Meet 11 Native-American-Owned Start-ups Who Made the Cut
Earlier this summer, we gathered at Change Labs headquarters in Tuba City to sift through dozens of applications for the summer 2019 Change Labs business incubator. On the table in front of us were ideas, early-phase start-ups, and businesses already in full swing—entrepreneurs setting out to peddle everything from beef jerky to solar panels to event-planning services. There was even a mobile hair salon that aims to roll up to community parking lots across the reservation to give kids haircuts the week school begins since everybody wants to start the year off looking his or her best. Spread out in front of our eyes, it was an inspiring vision of our Native economy in all of its resourceful, inventive, and entrepreneurial splendor, but it sure made for some tough decisions.
How do you choose when there are so many creative, hardworking people in our communities who see a gap in the market, a community need they are uniquely suited to meet, or a problem that they’ve made it their mission in life to solve? We spent days poring over the applications and conducting interviews, knowing there were many more deserving entrepreneurs than there were available slots in our intensive 12-18-month business incubator. In the end, we could only choose 11. Of course, for our tribal economies to be strong, resilient, and independent, this is just a tiny fraction of the number of small businesses we need to see flourish. But you have to start somewhere.
An inspiring cast of changemakers
The 11 entrepreneurs who made the cut are an inspiring crew working across many sectors of the economy. They include artists and craftspeople like visual, digital, and installation artist Tom Greyeyes and jeweler Thomas Deel Jr. who is gearing up to produce custom Native-inspired class rings, with the option of trying on a version popped out by a 3D printer to make sure you like it before ordering it in silver. There’s also leather artist Summer Brown of Lotus and Layne and designer Glenda Bennett, whose custom handbags feature prints and patterns inspired by Native culture.
In the social change department, there’s Suzanne Singer, co-founder of Native Renewables (https://www.nativerenewables.org/), a Berkeley-educated mechanical engineer aiming to retail affordable off-the-shelf solar units to off-the-grid families, units that produce enough power to keep the lights on for Native American families, so that children can see to do their homework at night without breaking the bank.
Here at Change Labs, we recognize that in order to build a healthy economy on tribal lands, we must stop dollars from leaking out of our tribal economy to be spent off the reservation. We need people to spend their money here, and we need those dollars to circulate several times through the economy, one hallmark of a healthy economic system. But in order for people to buy local and buy Native, entrepreneurs have to offer the goods and services that consumers are looking for.
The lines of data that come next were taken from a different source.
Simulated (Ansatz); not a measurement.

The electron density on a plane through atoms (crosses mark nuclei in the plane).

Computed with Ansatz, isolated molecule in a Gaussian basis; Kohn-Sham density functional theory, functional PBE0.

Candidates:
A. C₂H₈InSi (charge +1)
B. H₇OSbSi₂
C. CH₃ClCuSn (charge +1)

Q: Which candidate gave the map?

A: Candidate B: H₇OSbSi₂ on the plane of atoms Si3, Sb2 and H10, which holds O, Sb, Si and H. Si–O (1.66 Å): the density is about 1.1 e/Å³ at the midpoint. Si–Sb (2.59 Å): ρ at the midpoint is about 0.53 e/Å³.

That’s why Bennedict Keevama is out delivering beef and—during hunting season—elk and deer jerky to the Hopi Mesas while farmer Tyrone Thompson is marketing his expertise as a consultant helping schools plant and harvest gardens that produce fresh, sustainable crops to give families in rural reservation communities better access to fresh veggies as they work to put healthy meals on the table for their kids. Cheyenne Gordon (https://www.instagram.com/cheygordon/?hl=en) is leaving behind a successful modeling career in Los Angeles to return home to the Hualapai Reservation to run her own farm in Peach Springs.
In our rural communities, people can’t always get to the salon to have their hair cut and styled, so beautician Kristen J. Kaye will bring her mobile beauty salon to them.
Candice Mendez of Salt.V.Mo Events is bringing a decade of event-planning experience to bear, offering a full suite of event management services for everything from meetings to conferences to cultural gatherings that draw hundreds of participants from across the country.
“In my family, growing up, we’d have gatherings where we would feed 200 people, and we didn’t have electricity or running water,” Candice recalls. It was an experience that set her up to be flexible, inventive, and successful as an event planner. And for customers looking for tents, tables, sound equipment, and other necessities for everything from community fairs to family celebrations, Claudia Brandow is setting out to deliver them.
12-18 intense months ahead
Hats off to these 11 entrepreneurs, whose ideas, drive, and passion kept their businesses on the table through many tough rounds of elimination. Much work lies ahead, from our kick-off bootcamp next week, to marketing and branding strategy, accounting and finance training, and intensive hands-on business counseling to help our summer 2019 changemakers set goals, meet them, and blow past them. We know they have the grit and determination to make it through and we couldn’t be more excited to see what this group of inspiring small business people will achieve for themselves, their businesses, and their communities, as they go out and make change in the coming year.